Case in point: On Saturday night, Nate and I rode downtown to attend a fundraiser for the kids' preschool. The event coincided with 4/20. And in Denver, that's a big holiday. Over 80,000 people were gathered a few blocks from downtown to celebrate cannabis. As Nate and I rode closer to downtown, we found ourselves surrounded by throngs of people who were leaving the celebration. As we walked, people began running around us. It was a paranoid, group-think type of run and we weren't sure what was going on.
When we arrived at the event location, we found some bike racks, and I was ready to pose for a shot. It's not often that I wear make-up AND do my hair AND wear nice clothes, so I was hoping to document it. However, the crowd's odd behavior unsettled us. As we walked toward the restaurant, a manager ushered us in and locked the door behind us. Turns out, someone had shot three people at the park and people were fleeing. It was a somber start to the evening.

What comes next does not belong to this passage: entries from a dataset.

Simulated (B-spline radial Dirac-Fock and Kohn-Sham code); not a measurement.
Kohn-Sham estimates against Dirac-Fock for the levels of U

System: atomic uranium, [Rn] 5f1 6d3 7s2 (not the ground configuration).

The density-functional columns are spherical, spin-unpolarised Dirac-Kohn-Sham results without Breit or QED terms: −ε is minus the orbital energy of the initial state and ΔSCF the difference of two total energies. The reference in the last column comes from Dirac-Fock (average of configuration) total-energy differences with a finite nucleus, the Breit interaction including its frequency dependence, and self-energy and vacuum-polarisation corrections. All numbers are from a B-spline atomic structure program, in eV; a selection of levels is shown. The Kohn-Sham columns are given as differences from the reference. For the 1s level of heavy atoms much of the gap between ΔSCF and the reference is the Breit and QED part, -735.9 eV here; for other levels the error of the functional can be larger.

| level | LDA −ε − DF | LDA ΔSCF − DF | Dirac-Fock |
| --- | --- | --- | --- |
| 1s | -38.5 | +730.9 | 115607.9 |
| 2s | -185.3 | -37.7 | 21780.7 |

on Colfax, after Saturday's fundraiser // bike parked at school
using the bike seat as a makeshift basket // one of our many snowy rides this month
But, I digress. Obviously we're OK and the event was fantastic.
Here I am though, still stuck with this challenge of documenting the everyday. And then I review my pictures and I decide that the mundane isn't so bad. Because the collection of photos shows how much I'm riding with my family. The photos also mark the change of season. There's a bit more green showing up in photos now and sometimes I can ride without a coat or jacket. So this exercise isn't only recording my bike habits, it's a great reminder of how much we're embracing the outdoors and our (wo)man-powered ability to get ourselves from one place to another. And that's not so bad.